The play is so layered in mystery that it isn’t until the last scene that we learn exactly what kind of lecture Juliana is giving — or understand the full circumstances behind it. In the meantime, Metcalf presents a sequence of dazzling, often contradictory versions of her complex character.
Squaring her shoulders, the actress bristles with arrogant intelligence in early scenes of Juliana as a formidable career woman in her early 50s with no patience for inferior minds — and no tolerance for the distracting young woman who has come to her lecture wearing a yellow bikini.
Scribe has real feeling for the cruel, cutting witticisms of a smart woman surrounded by idiots, and Metcalf sinks her incisors into that unlovely but entertaining aspect of Juliana’s multi-faceted character.
Thesp shows another side of Juliana — the humiliated, deeply hurt and furiously angry face of a betrayed wife — when she and husband Ian (the invaluable Dennis Boutsikaris) meet in the office of a younger woman (Aya Cash) who appears to be a marriage counselor.
That contentious divorce would seem to solve the question of why this strong, assured woman feels compelled to play the ball-buster. Except for the fact that Ian insists that they are not, in fact, in divorce hell.
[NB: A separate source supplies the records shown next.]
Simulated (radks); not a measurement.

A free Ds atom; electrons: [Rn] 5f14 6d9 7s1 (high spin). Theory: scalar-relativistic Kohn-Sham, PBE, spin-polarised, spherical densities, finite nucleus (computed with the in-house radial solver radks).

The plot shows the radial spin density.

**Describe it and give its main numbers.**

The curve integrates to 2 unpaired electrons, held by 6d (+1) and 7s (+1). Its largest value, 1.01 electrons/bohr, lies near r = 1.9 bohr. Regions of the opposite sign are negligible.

Ian’s denials (“You know what surprises me? How cruel this thing has made you”) and Juliana’s own uneasy references to “glimmers” of doubt contribute to the growing air of suspicion about Juliana. Widening her perspective, scribe reveals more and more of her fascinating character — and Metcalf goes deeper and deeper into her tortured mind to show us this angry wife, this grieving mother, this desperate woman searching for “the other place”: The only place where she feels safe to be the many women she has been and the woman she is turning into.
Metcalf’s impassioned performance is amazing, but so is Juliana — and the young playwright with the courage to look her in the eye.